项目作者: hudsonmendes

项目描述 :
Udacity Nano Data Engineering Degree, Capstone Project
高级语言: Jupyter Notebook
项目地址: git://github.com/hudsonmendes/nanodataeng-capstone.git
创建时间: 2020-08-08T21:06:14Z
项目社区:https://github.com/hudsonmendes/nanodataeng-capstone

开源协议:

下载


Movie Review Sentiment Analysis

The project follows the follow steps:

  • Step 1: Scope the Project and Gather Data
  • Step 2: Explore and Assess the Data
  • Step 3: Define the Data Model
  • Step 4: Run ETL to Model the Data
  • Step 5: Complete Project Write Up

Project Summary

The present project expresses the fact artist review sentiment and film review sentiment, based on the data provided by IMDb and TMDb

The goal of our Data Pipeline is to publish a PDF report to S3 with the following summarised information:

  1. Top 10 Films
  2. Worst 10 Films
  3. Review Sentiment Distibution
  4. Top 10 Actors/Actresses in Best Reviewed Films
  5. IMDb Average Voting vs TMDb Sentiment Reviews through Years

Our data sources are:

Complete Technical Specification

Please refer to the Movie Review Sentiment Analysis Notebook for end-to-end understanding of the project, as well as setup instructions.

Schema

Star Schema: Review Sentiments by Film

Star Schema: Film Review Sentiments

Star Schema: Film Review Sentiments by Cast

Star Schema: Cast Review Sentiments

Data Dictionary

fact_films_review_sentiments

Attribute Type Nullable Value
date_id timestamp not null yyyy-mm-dd, foreign key to dim_dates
film_id int not null foreign key to dim_films
review_id int not null foreign key to dim_reviews
review_sentiment_class short null [-1, 1] value representing the sentiment, classified by our model

fact_cast_review_sentiments

Attribute Type Nullable Value
date_id timestamp not null yyyy-mm-dd, foreign key to dim_dates
cast_id int not null foreign key to dim_cast
review_id int not null foreign key to dim_reviews
review_sentiment_class short null [-1, 1] value representing the sentiment, classified by our model

dim_dates

Attribute Type Nullable Value
date_id timestamp not null primary key
year int not null year of timestamp in int format
month int not null month of timestamp in int format
day int not null day of timestamp in int format

dim_films

Attribute Type Nullable Value
film_id varchar(32) not null idmb_id
title varchar(256) not null the original title of the film
release_year int not null year in which the film was released

dim_cast

Attribute Type Nullable Value
cast_id varchar(32) not null cast_id in the IMDB database
film_id varchar(32) not null imdb_id
full_name varchar(256) not null the name of the actor or actress

dim_reviews

Attribute Type Nullable Value
review_id varchar(32) not null review_id in the TMDb database
film_id varchar(32) not null imdb_id
text varchar(32) not null review text for sentiment classification

Choice of Technology

The present solution allows Data Analysts to perform roll-ups and drill-downs into film review sentiment facts linked to both films and actors.

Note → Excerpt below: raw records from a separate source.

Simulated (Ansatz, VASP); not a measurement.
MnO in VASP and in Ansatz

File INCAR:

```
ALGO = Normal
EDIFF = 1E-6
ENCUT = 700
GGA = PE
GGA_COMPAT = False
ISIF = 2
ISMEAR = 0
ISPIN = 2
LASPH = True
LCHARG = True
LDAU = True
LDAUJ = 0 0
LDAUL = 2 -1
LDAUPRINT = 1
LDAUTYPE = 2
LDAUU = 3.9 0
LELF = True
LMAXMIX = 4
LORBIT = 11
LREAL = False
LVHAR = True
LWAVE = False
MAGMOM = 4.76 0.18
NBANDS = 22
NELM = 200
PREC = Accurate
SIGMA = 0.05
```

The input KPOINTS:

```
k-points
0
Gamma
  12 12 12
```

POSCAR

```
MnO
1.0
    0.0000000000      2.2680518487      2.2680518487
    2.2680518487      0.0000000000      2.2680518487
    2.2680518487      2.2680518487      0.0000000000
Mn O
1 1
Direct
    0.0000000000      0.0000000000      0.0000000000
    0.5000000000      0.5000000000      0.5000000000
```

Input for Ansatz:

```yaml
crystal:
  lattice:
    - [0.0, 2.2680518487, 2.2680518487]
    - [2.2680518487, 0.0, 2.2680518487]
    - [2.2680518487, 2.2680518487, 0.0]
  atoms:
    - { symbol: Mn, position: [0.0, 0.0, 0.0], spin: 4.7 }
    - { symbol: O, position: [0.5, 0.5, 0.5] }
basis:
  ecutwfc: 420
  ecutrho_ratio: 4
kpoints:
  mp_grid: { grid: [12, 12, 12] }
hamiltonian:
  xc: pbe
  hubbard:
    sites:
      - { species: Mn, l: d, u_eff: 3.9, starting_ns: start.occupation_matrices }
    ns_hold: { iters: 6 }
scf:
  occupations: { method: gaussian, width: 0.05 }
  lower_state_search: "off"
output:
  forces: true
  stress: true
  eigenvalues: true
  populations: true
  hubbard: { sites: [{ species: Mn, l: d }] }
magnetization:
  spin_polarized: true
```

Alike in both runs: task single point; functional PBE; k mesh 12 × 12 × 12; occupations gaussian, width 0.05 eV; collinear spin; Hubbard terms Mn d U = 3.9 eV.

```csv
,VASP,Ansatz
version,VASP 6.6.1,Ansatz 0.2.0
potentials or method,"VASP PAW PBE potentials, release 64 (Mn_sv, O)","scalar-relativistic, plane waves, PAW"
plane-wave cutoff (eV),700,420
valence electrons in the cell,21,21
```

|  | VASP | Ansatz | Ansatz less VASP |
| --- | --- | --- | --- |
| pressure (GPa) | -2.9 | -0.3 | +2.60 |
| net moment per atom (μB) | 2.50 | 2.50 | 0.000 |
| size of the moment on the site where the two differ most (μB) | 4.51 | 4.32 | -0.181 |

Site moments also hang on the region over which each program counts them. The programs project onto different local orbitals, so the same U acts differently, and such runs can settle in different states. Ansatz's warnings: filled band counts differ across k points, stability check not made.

Since the raw data provided into S3 and reported on demand to the Data Analysis Team who can then perform further analysis on the database, a single write step is required, whereas many reads and aggregations will be performer.

Given those requirements, the choice of technology was the following:

  1. AWS S3 to store the raw files from IMDb and TMDb films, reviews and casting.

  2. AWS Redshift to produce a Data Warehouse with the required dimension and fact tables.

  3. Tensorflow to allow us training a model and running the classification

  4. Apache Airflow to automate our Data Piepeline.

Scalability

This solution is scalable, under each of the following scenarios, as follows:

Scenario 1: The data was increased by 100x

The technology employed is extremely elastic. Under 100x the size of the same data:

  1. AWS S3 would hold the files absolutely in the same maner, without any penalty:
  1. Q: How much data can I store in Amazon S3?
  2. The total volume of data and number of objects you can store are unlimited. Individual Amazon S3 objects can range in size from a minimum of 0 bytes to a maximum of 5 terabytes. The largest object that can be uploaded in a single PUT is 5 gigabytes. For objects larger than 100 megabytes, customers should consider using the Multipart Upload capability.
  3. Source: https://aws.amazon.com/s3/faqs/
  1. AWS Redshift COPY and INSERT operations would perform perfectly well, since there is no upper limit for them, and the INSERT statements have been done using the INSERT INTO SELECT FROM form, that is optimised in redshift:
  1. We strongly encourage you to use the COPY command to load large amounts of data. Using individual INSERT statements to populate a table might be prohibitively slow. Alternatively, if your data already exists in other Amazon Redshift database tables, use INSERT INTO SELECT or CREATE TABLE AS to improve performance. For more information about using the COPY command to load tables, see Loading data.
  2. Source: https://docs.aws.amazon.com/redshift/latest/dg/r_INSERT_30.html
  1. Table Scanning Operations like review classification are done by running a SELECT query in AWS Redshift and then streaming through the results to get classified by the model.

    3.1. Computer Resources will not be particularly hit, given the fac that the classification is done by streaming through a small part of the dataset per time.

    3.2. Time length to Classify Reviews will increase linearly as the data increases. Some level of parallelisation of this procedure (based on a foor loop) will be required.

  2. The Data Warehouse has been designed for intesive reading and aggregation on the fact tables, and works on files with json lines precompiled in S3, and processed in batches.

    4.1. Should intensive writing be a requirement, instead of databases, we could have a message/queue based system that (a) would Write streams of files to s3 and (b) Use Apache Spark to compile our facts.

Scenario 2: The pipelines would be run on a daily basis by 7 am every day

  1. The Data Warehouse Building DAG would have to be scheduled for 00:00 every day.

  2. Landing times will be required to be setup with alerts, so that we can keep track of late deliveries.

  3. COPY and INSERT from the Data Warehouse Building DAG should be little affected, even if the data increases to 100x, because they currently run within 20 seconds, which in the worst case scenarios giving us a 6h safety window.

  4. However, the Review Classification part of the DAG, should the data increase sensibly, could take too long to finish. Parallelisation of that task will need to be taken into consideration.

Secenario 3: The database needed to be accessed by 100+ people.

  1. AWS Redshift maximum number of concurrent user defined queries is 50, according to AWS documentation

  2. However, fact tables are optimised for reading, and the queuing time for each of the 50 concurrent times should be trivial.

  3. Therefore, the system would easily sustain a much larger number of users (100+) with great level of fault tolerance.